Back in 2004 I was earning £150,000 per year with a 25% stake in a successful internet company
However I was unsettled. Living in a world where unemployment and poverty was getting worse globally year after year, I decided to take a handbrake turn off the corporate highway, sold my assets and start a journey to see if I could get involved and help.
In 2005 I witnessed many things including 260 people shivering in doorways in winter in a rich London borough as well as married couples sleeping rough in Sainsbury’s car-park. I also met many ex-professionals eating and staying in rough sleeper hostels and soup kitchens.
What struck me is many of them didn’t have any addiction issues and seemed to spiral from incidents of redundancy and worklessness. And then there was ex small-business owners who crashed because clients didn’t pay them on time when they were financially able to.
So here they are – trapped in homeless shelters and looked down on by society – and yet a year ago they were in society, with homes, with jobs and living a life we all aspire to have. It dawned on me that this really is something that can happen to anyone.
And then it happened to me. Fast-forward a few years and during 2008 I ate in soup kitchens myself six times – with the staff recognising me as the person who just a few years earlier was researching unemployment and poverty with a passion to end it.

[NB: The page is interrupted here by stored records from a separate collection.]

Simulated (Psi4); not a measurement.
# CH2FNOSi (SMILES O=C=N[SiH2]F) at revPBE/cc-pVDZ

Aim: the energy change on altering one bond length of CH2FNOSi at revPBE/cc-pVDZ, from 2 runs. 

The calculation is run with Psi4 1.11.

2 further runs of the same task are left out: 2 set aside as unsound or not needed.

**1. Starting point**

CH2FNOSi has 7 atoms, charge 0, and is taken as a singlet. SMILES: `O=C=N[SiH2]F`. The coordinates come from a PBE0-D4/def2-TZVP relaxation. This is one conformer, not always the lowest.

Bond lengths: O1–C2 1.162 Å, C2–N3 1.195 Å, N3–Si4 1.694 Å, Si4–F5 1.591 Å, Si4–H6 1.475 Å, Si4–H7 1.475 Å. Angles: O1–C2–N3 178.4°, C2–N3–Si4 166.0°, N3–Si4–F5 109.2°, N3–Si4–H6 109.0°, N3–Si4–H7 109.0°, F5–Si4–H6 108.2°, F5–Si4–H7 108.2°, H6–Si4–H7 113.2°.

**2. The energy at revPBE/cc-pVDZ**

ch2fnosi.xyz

The reason was simple – a corporate client I was producing a project for in 2007 defaulted on £75,000 they owed – and in turn I owed to the supply chain I’d built for them to deliver a complex project. It was David versus the Goliath of a global procurement company. And that meant the development of Whitebox Digital also froze as the money I was making was being used to fund its development.
So that was it – immersed into extreme poverty by a business not paying what they owed even though they could pay. A similar story to what I’d heard by others in homeless shelters during my research but now I’d experienced it first hand and the social damage these decisions cause.
I tried to get a loan from the bank but this was recession year so all lending froze. The only way out was to trade – which I tried to do but with the recession it was near impossible to do so – and when the money kept running out I was back in soup kitchens for food. After 12 months I still hadn’t sorted the problem out and it looked like it could be the end of the road for me and the mission I was on.
And then a miracle happened. A philanthropist heard my testimony about how I’d left the corporate sector to tackle poverty and about the chain of events that unfolded and threatened to stop me in my tracks. Even though I wasn’t a charity he transferred £75,000 into my bank account the following Monday so I could continue the journey. And that I will.
I don’t regret the last 12 months – in fact I learned so much more both about who I am as a person and also that business done badly causes many of the social problems around us. But the good news is if that’s the case then imagine what an army of good businesses could do to change the world for the better. I look forward to when that day comes.
Onwards.
Addendum (added 26/12/2011): Friends and family asked me why during these 12 months of hardship and soup kitchens in 2008 when there didn’t look like a way out I didn’t just give up, close the company and go back to being employed on a high salary and to the rich lifestyle I left behind. The reason is now explained in this blog: ‘Today is the 7th anniversary of the Thailand Tsunami…“)

January 31, 2009


Awesome story.
Wow, David – very moving. Thanks for sharing. Stay in touch, let’s keep chatting. I had no idea this turn of events had transpired.
Very Inspiring Dave
Such an inspiration.. when will the book come out??
)…
I remember hearing you tell this story at SIE in the summer of 2010 (“always remember, poker face”). Tremendous. Great what you’re doing with WB. Best of luck to you.